Business cards serve a variety of purposes: They provide your contact information to a potential client or partner, and they serve as a marketing tool for your business. It’s important to carry your business cards everywhere with you, because you never know when a simple errand can turn into a networking opportunity. Chatting up the fellow next to you at the auto repair shop? He could be your next customer! And that’s why your business cards need to be memorable. Here are five tips for the next time you order a batch:
Start with a template. Maybe you’re not the best graphic designer, but that doesn’t mean you can’t create your own great-looking business card. Templates provide a good starting point and ensure your cards will be print-ready. Also, free templates are available to you!
Include all your information. Think about what type of business you’re in and which contact information is the most important. If your company is a brick-and-mortar one, definitely include your address prominently. But if customers don’t come to your office, think about including your physical address on the back of the card and list your other contact information – phone number, e-mail, website – on the front. Do you have a blog, Twitter account or Facebook page? Consider adding those to your card. Do you have international clients? Consider ordering an extra set that includes your country code and phonetic name spelling.
Go green. Business cards don’t need to be a waste of trees. You can choose top-quality, 100 percent recycled paper. Also, look for printers that use soy-based inks, which are environmentally friendly since they emit fewer volatile organic compounds than traditional, petroleum-based inks.
Try a die cut to make them stand out. Some people collect a lot of business cards; they might have multiple Rolodexes of them. To make a potential client pause as he or she flips through all those cards, print them with rounded corners or a custom die cut. People respond to visuals, and a tangible business card in their hand that has a unique design will create a stronger memory.

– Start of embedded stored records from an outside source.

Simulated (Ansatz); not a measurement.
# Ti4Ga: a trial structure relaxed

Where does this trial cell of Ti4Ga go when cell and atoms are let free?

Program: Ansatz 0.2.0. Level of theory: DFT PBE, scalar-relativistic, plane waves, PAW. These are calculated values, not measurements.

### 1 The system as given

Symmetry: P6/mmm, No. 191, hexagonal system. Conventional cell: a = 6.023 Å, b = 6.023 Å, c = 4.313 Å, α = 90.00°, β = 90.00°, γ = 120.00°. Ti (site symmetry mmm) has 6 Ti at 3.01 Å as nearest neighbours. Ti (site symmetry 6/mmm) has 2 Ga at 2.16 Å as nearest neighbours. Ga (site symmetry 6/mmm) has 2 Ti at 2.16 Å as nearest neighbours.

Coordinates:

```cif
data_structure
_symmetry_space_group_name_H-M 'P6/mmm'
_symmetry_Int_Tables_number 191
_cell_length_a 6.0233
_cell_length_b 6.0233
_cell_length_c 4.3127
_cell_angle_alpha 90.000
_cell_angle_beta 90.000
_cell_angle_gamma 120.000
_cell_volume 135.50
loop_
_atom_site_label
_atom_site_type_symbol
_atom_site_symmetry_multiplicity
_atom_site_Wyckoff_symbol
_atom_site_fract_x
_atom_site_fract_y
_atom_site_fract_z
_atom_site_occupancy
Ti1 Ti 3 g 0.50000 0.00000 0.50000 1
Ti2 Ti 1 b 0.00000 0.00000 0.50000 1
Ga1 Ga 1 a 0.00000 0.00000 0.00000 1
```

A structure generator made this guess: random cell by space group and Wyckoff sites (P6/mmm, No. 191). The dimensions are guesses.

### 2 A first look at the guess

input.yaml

Order an extra set with no name on them. How many times have you started a new job only to be sent out into the field immediately? It’s happened to me, and I had to introduce myself to a slew of contacts with no business cards to hand out. When ordering new business cards for your staff, think about getting a set with no name but all the company’s information – they’ll be great for new employees to use until their personalized ones are printed.
Free isn’t always best. You’ve probably seen advertisements offering free business cards – “You only pay shipping and handling!” But beware, because it might be too good to be true. A lot of these offers are advertising ploys for the printing company, as they might promote their own business on your cards. And what will the people you meet think of your company then?